Thursday, March 29, 2007

"Save the Sari"

Don't know if it is a hoax, but it sounds really bizarre. Shashi Tharoor, the man in running for the top post of United Nations (but who lost), has this rant about Indian women not preferring to wear Sari anymore (link to the dreaded TOI website):

So why has this masterpiece of feminine attire begun fading from our streets? On recent visits home to India I have begun to notice fewer and fewer saris in our public places, and practically none in the workplace. The salwar kameez, the trouser and even the Western dress-suit have begun to supplant it everywhere. And this is not just a northern phenomenon, the result of the increasing dominance of our culture by Punjabi-ised folk who think nothing of giving masculine names to their daughters.
The last line had me in splits. Anyway, is there a more wasteful and irrational dress than Sari? I don't think so. As perfect an example of "conspicuous leisure" as it can get.
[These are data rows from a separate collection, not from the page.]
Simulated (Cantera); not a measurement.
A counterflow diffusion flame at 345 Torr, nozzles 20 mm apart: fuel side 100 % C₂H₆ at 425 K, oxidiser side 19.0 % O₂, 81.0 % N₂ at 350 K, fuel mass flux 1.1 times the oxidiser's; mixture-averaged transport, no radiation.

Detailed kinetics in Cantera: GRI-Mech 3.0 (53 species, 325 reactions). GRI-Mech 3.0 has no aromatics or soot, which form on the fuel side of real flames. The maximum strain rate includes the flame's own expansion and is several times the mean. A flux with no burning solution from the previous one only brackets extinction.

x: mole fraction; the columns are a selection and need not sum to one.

Link via Emma who also has a wonderful response.

11 comments:

jyothsnay said...

yup, I read this too.n such a relatabale introspection.I am jst back from my Mumbai trip where I went for a business meeting.n dnot know, but felt like wearing a silk sari (for a change! from jeans n skirts) ..n what an elegant relief to the onlookers as well as to self, I guess, my elegant sari n the way I draped self in & the way I carried this well crafted attire certainly drew many glances of admiration, amidst the sorority clad in casuals,wild west jeans, semi naked!
I do agree with our beloved diplomat n writer, somehow we are losing touch with this magnificient attire that would bring out sensuous, elegant n poised woman of every woman.the spontaneous pat could be it's not convenient, really demands a lot of care n attention n certaonly not as a regular wear, especially, for working women who are more conscpicuous in the streets.sure, but it certainly deserves all that stress..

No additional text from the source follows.